As the region's waste hits an all time high, Deirdre Dudley-Owen, senior waste consultant, Hyder Consulting Middle East discusses waste management strategies, waste water and public private partnerships (PPPs).

INTERVIEWS, Facilities Management

As the region's waste hits an all time high, Deirdre Dudley-Owen, senior waste consultant, Hyder Consulting Middle East discuss waste management strategies, waste water and public private partnerships (PPPs).

The population of Dubai has increased from 2.4m to 4.3m between 1995 and 2004, with an average annual growth of 7.9% (State of Environment Report).

Figures from the UAE's government website show that per capita, household waste generation has reached 730kg a year in Abu Dhabi and 725kg a year in Dubai, although this may refer to municipal solid waste (MSW) as opposed to domestic.

In areas such as Ajman, the population could grow from the current 207,000 to 2.17 million by 2030. This is primarily due to the supply of new apartments and properties which are based on an allowance of 35m2 a person for the gross floor area.

This increase in population coupled with an increase in wealth and a society where the consumer is king, means that waste will continue to grow at rates which will outstrip the capacity of the current infrastructure.

The Emirates are gearing up for the challenge by building new waste transfer stations, new materials recycling facilities, new landfills and investigating the various residual treatment options.

These actions are a good start, but strategies are needed to guide waste management up through the principles of the waste hierarchy and provide clear action plans to enable the different municipalities to tackle waste in the short, medium and long term.

Waste management strategies

Waste management strategies set out key measures needed to achieve the goals of waste minimisation and recycling of materials such as paper, card, plastics, aluminium and other high value recyclate.

The strategies also include recommendations for treatment facilities ranging from landfill to incineration which may be the best environmental and economic option for residual waste treatment.

The efficiency of the waste strategy is based on the accuracy of the waste generation figures. These figures may sound simple to come by but the gathering of this data is one of the most time consuming and challenging aspects of waste management in the Middle East.

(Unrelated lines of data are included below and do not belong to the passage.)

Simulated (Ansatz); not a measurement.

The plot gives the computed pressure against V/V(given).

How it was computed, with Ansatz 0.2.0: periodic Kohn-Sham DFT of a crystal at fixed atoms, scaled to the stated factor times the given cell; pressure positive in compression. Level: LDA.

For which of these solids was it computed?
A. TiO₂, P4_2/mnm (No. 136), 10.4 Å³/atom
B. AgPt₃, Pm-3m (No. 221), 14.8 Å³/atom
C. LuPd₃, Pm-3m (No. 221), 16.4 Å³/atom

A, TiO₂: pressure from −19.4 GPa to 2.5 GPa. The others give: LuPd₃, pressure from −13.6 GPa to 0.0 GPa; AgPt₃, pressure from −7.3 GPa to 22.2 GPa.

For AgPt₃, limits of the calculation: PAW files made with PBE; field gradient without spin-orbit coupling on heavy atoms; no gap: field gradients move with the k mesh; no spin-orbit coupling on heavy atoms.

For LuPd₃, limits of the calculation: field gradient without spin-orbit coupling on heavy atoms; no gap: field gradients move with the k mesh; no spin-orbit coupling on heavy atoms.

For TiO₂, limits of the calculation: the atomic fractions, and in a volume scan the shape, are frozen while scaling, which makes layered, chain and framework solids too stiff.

Waste scavenging for valuable materials happens all over the world. Scavengers are very low income earners and rely on this activity either to boost income or as a sole form of income.

They are a valuable part of the chain and waste they pick out of the bin will be recycled in countries such as China, Bangladesh and India. But we can't accurately assess how much of the waste generated at source is recyclable, unless there is a formal system in place to ensure all recyclable material is weighed.

This is not a feasible option as long as the scavengers continue to operate in the current manner, as it is not in their or the person who is buying the waste, interest, for the value of the waste to be known. 

International practices split the waste stream into domestic, commercial and industrial. It is then further divided into hazardous, construction and demolition waste. This is not the case in the UAE.

A recent survey carried out in a smaller Emirate by the Hyder Consulting waste team, found that waste streams are not divided up clearly. This means the collection of data on commercial waste streams, for example, has to somehow estimate the small amounts of commercial waste that may go straight to landfill without being weighed.

Ideally, for the data on this stream to be accurate, the waste collected must first go to a facility where it is weighed. Domestic waste is separated from commercial and industrial, but there is still scope for improvement.

There are other obstacles in gathering waste data such as language barriers and unavailability of accurate recording systems. Many of the labourers who work in this sector are from India, Pakistan and South East Asia that encompasses a multitude of languages and dialects.

The UAE is embarking on a new journey of data collection. The first attempts will provide the stepping stones for future data gathering exercises to take place but there will be gaps. If we continue to work with the local municipalities we can fill these gaps and strengthen the knowledge base for the future.